If you run a restaurant in Shelby, Boiling Springs, Kings Mountain, Forest City, or anywhere in Cleveland County, and your website has an online menu, a reservation form, or an online ordering system, you're in the single most-targeted industry category. That's not fear-mongering. That's what the 2025 lawsuit filing data says. And if you've been thinking about whether your website needs a redesign, accessibility compliance is the reason to do it now rather than later -- before a demand letter arrives in the mail.
An additional data point that should concern any business owner: 1,427 of the 2025 lawsuits targeted companies that had been previously sued. Serial litigation is a documented feature of this legal environment. If a plaintiff's attorney finds your website non-compliant and sues you, the odds are high that they'll return in subsequent years to check whether you actually fixed the problems. Paying a settlement without remediating the underlying accessibility issues doesn't close the door. It opens it wider for round two. And round three.1
95.9% of top websites fail WCAG - here are the four biggest violations
Yes - 95.9% of the top one million homepages have at least one detectable WCAG 2.1 failure, with an average of 51.4 errors per page. These are not exotic, hard-to-fix issues. They are fundamental problems in HTML and CSS that any competent developer can fix. The four most common violations - low contrast text, missing alt text, unlabeled form fields, and empty links - account for the majority of all WCAG failures and are the same issues plaintiffs' attorneys scan for with automated tools.
The WebAIM Million report, which runs automated scans across the homepages of the top one million websites, found that 95.9% of those homepages had at least one detectable WCAG 2.1 failure. The average number of detectable errors per homepage was 51.4. These aren't exotic, hard-to-fix issues. These are fundamental problems in the HTML and CSS that any competent developer can address.3 51 errors per page. On average. How many do you think your site has?
The four most common violations break down like this. Low contrast text appears on 83.9% of homepages. This means the color of text against its background doesn't meet the minimum contrast ratio of 4.5:1 for normal text or 3:1 for large text. Gray text on a white background, light gray text on a slightly darker gray background, white text over a photo without a sufficient dark overlay -- these are design choices that look clean and modern but fail WCAG. And they're among the easiest violations for automated scanners to detect, which means they're among the easiest for plaintiffs' attorneys to find.3 Low-hanging fruit for a lawsuit. Don't let it be your fruit.

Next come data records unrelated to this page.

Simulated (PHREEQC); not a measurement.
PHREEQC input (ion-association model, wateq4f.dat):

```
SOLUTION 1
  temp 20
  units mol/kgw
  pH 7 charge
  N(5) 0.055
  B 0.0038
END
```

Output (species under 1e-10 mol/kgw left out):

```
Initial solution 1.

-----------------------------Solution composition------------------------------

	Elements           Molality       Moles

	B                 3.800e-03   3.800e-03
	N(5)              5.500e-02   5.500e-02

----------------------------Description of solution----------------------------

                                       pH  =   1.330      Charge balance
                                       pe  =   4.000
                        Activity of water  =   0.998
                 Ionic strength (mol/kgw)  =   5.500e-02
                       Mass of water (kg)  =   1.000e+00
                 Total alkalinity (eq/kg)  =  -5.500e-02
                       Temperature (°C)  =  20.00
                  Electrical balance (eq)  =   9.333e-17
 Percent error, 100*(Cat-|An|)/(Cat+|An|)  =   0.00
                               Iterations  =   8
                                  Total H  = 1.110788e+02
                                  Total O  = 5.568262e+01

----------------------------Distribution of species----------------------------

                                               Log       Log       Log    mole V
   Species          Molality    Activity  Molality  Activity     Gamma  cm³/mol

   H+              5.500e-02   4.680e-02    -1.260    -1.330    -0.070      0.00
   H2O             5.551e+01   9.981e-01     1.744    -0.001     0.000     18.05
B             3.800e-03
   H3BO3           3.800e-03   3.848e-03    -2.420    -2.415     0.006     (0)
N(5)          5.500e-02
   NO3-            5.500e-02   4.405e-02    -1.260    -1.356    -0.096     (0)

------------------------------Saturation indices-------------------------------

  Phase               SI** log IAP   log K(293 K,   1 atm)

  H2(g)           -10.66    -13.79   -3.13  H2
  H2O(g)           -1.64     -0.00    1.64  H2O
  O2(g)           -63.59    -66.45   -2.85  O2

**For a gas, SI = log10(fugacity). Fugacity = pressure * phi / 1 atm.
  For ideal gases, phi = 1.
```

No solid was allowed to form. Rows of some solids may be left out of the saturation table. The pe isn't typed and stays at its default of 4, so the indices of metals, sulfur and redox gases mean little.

Missing alternative text appears on 53.1% of homepages. Every image on your website needs an alt attribute that describes the image for screen reader users. Decorative images need an empty alt attribute (alt="") so screen readers skip them. Images that contain text need alt text that conveys that text. Images that are links need alt text that describes the link destination. I audit small business websites in Cleveland County all the time, and missing alt text is almost always the most frequent issue I find. A five-minute scan. Hundreds of missing descriptions. Every one of them a potential line item in a lawsuit filing.3
Missing form input labels appear on 51% of homepages. Every form field -- contact forms, newsletter signup boxes, search bars, reservation forms, checkout fields -- must have a properly associated label element so screen readers can tell users what information to enter. A placeholder attribute inside an input field isn't a substitute for a label. This is one of the most litigated WCAG failures because it's trivially easy to detect programmatically and it blocks a core function: submitting forms. If a blind user can't complete your contact form, they can't become your customer. And a plaintiff's attorney can prove it in thirty seconds with free software.3
Empty links appear on 46.3% of homepages. A link element must contain text or an image with alt text that describes the link's purpose. Links that contain only an icon with no accessible name, links that are visually hidden with no text alternative, and links where the href points to nowhere meaningful -- these all fail. Screen reader users navigating by links get nothing useful from empty link elements. Imagine tabbing through a page and hearing "link" over and over with no description of where it goes. That's what 46.3% of the top million sites are serving to users who rely on assistive technology.3
These four violations alone account for the majority of WCAG failures on the web. If your small business website fixes these four things, you've addressed the most common, most detectable, and most frequently litigated accessibility barriers. This isn't a complete WCAG 2.1 AA compliance program -- accessibility goes deeper than these four items -- but it's the practical starting point for any small business that can't afford a full audit upfront.
Key point: The four most common WCAG violations -- low contrast text, missing alt text, unlabeled form fields, and empty links -- account for the majority of lawsuits. Fix them and you've addressed the low-hanging fruit that plaintiffs' attorneys scan for first.
The DOJ's April 2026 rule makes WCAG 2.1 AA the legal standard
On April 24, 2026, the DOJ formally codified WCAG 2.1 AA as the legal standard for digital accessibility under the ADA. While the rule directly applies to state and local governments, its impact on private businesses is immediate: plaintiffs' attorneys now have a federal regulation to cite in Title III lawsuits against private companies. The argument went from persuasive guidance to codified law, and that shift makes defending non-compliant websites significantly harder.
On April 24, 2026, the DOJ published a final rule under Title II of the ADA requiring all state and local government websites and mobile applications to conform to WCAG 2.1 AA. The compliance deadlines vary by entity size -- some have two years, some have three -- but the standard itself is now formally codified in federal regulation.4 This is the line in the sand. No more ambiguity about which standard applies.
This rule matters for private businesses even though it doesn't directly apply to them. Here's why: when a federal court adjudicates a Title III ADA website lawsuit against a private business, the judge needs a standard to measure accessibility against. Before the DOJ rule, there was no formal federal regulation defining that standard. Courts referenced WCAG 2.1 AA as persuasive guidance, but it wasn't codified. Now, the DOJ has formally stated that WCAG 2.1 AA is what digital accessibility means under federal law. That gives plaintiffs' attorneys a much stronger argument in Title III cases: "The federal government has already determined that WCAG 2.1 AA is the accessibility standard for digital services. This private business website fails that standard." The argument just got a lot harder to fight in court.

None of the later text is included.